The entire theoretically effective expansion angle of the supersonic duct should be more than 10°, but less than 40°, preferably between 15° to 30° from the smallest to the largest diameter. According to the currently applicable roughness values, the uppermost limiting angle (total angle) relative to the series production is 35° to 36°. In a conical acceleration duct, the compressed air is essentially accelerated steadily. The nozzle duct segment directly before the supersonic duct is preferably designed approximately cylindrically, with the conveyer component being blown into the cylindrical segment in direction of the acceleration duct. The introduction force on the yarn is increased with the length of the acceleration duct. The nozzle enlargement and/or the increase of the Mach number results in the intensity of the texturing. The acceleration duct should have at least one cross-sectional enlargement area of 1:2.0, preferably 1:2.5 or greater. It is furthermore proposed that the length of the acceleration duct is 3 to 15 times greater, preferably 4 to 12 times greater, than the diameter of the yarn duct at the beginning of the acceleration duct. The acceleration duct can be designed to expand completely or in part steadily, it can have conical segments, and/or it can have a slightly spherical form. However, it is also possible to develop the acceleration duct in fine steps and it can have different acceleration zones, with at least one zone with great acceleration and at least one zone of small acceleration of the compressed air jet. If the aforementioned parameters for the acceleration duct were maintained, the aforementioned variations of the acceleration duct proved to be nearly equal in value or at least equivalent. Downstream of the supersonic duct, the yarn duct has a strongly convex, preferably trumpet-shaped yarn duct orifice that is enlarged by more than 40°, with the transition from the supersonic duct into the yarn duct orifice preferably being intermittent. A decisive factor was also found in that a deflector can positively influence and stabilize the pressure conditions in the texturing space. Another preferred embodiment of the texturing nozzle is characterized in that it has a continuous yarn duct with a cylindrical center segment into which the air feed runs.
All earlier experiments only confirmed that for the data determined with texturing nozzles with radial air blast into the yarn duct according to EP 0 088 254, the optimal injection angle for the treatment air is around 48°. As a compete surprise, it was found with the latest experiments that the enlargement of the injection angle with nozzles in accordance with EP 0 880 611 already led to an unexpected increase in the quality of the textured yarn in the first series of experiments. Thereafter, the inventors realized that the two process zones,
From the area of yarn interlacing, which is not an object of the present application, it is known that the yarn opening effect is greatest at an injection angle of 90°. The objective of the interlacing is to form regular knots in the yarn. For an example of interlacing, reference is made to DE 195 80 019. With textured yarn, however, knots are absolutely undesired. There is a limit for the injection angle for the two principally different processes of the formation of knots and the formation of loops. From the various functions for obtaining the highest yarn qualities, even at the highest yarn transport speeds, an unexpected increase was achieved, which is described in detail in the following. At least from the view of the applicant, it was seen as a huge disadvantage that the production of the so-called nozzle cores required high-effort production processes. All attempts with more economic procedures, such as the pressing or injection moulding, for example, failed. In the scope of the allowances, it was not possible to produce acceptable blanks, either in the press- or in the injection molding process. The reason for this was in the specifics of the material, i.e., ceramic. Ceramic is still one of the best materials in view of wear-and-tear and/or resistance.

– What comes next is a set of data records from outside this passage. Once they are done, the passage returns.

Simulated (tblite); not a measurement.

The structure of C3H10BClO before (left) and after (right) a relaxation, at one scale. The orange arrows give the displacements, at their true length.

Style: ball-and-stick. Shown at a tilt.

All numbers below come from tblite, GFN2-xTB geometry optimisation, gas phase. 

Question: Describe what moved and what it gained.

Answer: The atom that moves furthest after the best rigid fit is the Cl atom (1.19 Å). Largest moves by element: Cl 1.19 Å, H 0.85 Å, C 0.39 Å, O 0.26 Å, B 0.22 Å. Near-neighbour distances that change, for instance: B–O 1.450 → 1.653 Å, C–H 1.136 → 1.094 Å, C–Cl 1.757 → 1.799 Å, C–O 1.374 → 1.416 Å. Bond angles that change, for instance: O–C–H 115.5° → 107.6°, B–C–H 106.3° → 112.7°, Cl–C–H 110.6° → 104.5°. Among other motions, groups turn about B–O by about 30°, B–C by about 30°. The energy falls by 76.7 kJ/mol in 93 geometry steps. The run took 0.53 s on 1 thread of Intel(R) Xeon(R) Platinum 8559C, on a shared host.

The new invention was then based on attaining the objective to ensure, on the one hand, all of the known advantages of the described nozzle cores, while on the other hand, develop new production methods that allow an economical production of the nozzle cores.
The method in accordance with the invention is characterized in that the ceramic nozzle core is designed with nearly constant wall strength and its size is reduced to the central functions of the yarn treatment duct with air injection and yarn outlet for the formation of loops, and that it is produced in the molding process.
A very advantageous embodiment is characterized in that the ceramic nozzle core is injection molded in the high precision process.
The nozzle core in accordance with the invention is characterized in that it is developed as a ceramic nozzle core with approximately constant wall strength, that its size is reduced to the central functions of the yarn treatment duct with air injection and yarn outlet for the formation of loops, and that it can be produced in the molding process.
Until now, the applicant proceeded on the assumption that an important criterion for any new development is to develop the nozzle core as a replaceable core so that a nozzle core with other internal dimensions and air inlet angles can be inserted. This makes it possible, for example, to replace an existing state of the art nozzle core with only a few manipulations and to use all advantages of the new development. Only now has the inventor realized that this requirement, which in itself is a positive one, was taken too literal in past developments and strongly inhibited the further development. Consequently, any new nozzle core was developed with outer dimensions that were identical to the old nozzle cores. As a result, the blanks for the nozzle core increasingly could not be produced in the injection- or pressing process any more, and/or the conditions for a production in the molding process became increasingly less favorable. The new invention has let go of the literal urge to develop the ceramic nozzle core as a replacement core. Rather, the development is geared consequently toward the interior central functions. The entire structure can now be determined according to the requirements of injection molding technology and developed, for example, by a division into two, as a ceramic nozzle core in miniaturized fashion with an outer ceramic nozzle jacket. Only the outer jacket receives the dimensions of the nozzle cores of the state of the art, which also take over the function of the replacement core.
The new invention allows a number of especially advantageous embodiments, with reference being made to the claims 4 to 10. An especially advantageous embodiment is characterized in that the yarn treatment duct has at least one cylindrical segment as well as an enlarged segment, with the air injection being arranged within the cylindrical segment, preferably approximately in the center area of the longitudinal side of the ceramic nozzle core. According to EP 0 088 254, the enlarged segment can be developed completely in trumpet-shape, or according to EP 0 880 611 it can have a conical as well as a trumpet-shaped segment. The yarn duct has a center segment, which is preferably cylindrical and transitions into the conical enlargement in transport direction without jump, with the compressed air being blown into the cylindrical segment with sufficient distance to the conically enlarged supersonic duct. The experiments in connection with the new invention revealed several new findings:
With texturing nozzles with intensified supersonic flow according to EP 0 880 611, a quality improvement could be achieved with each yarn titer if the air injection angle was increased to over 48°. The increase in quality begins with a clear-cut rise when the angle is enlarged to over 50°. The yarn quality remains surprisingly stable at air injection angles greater than 52°, partially to 60° and even to 65°. However, the optimum injection angle also depends on the yarn titer.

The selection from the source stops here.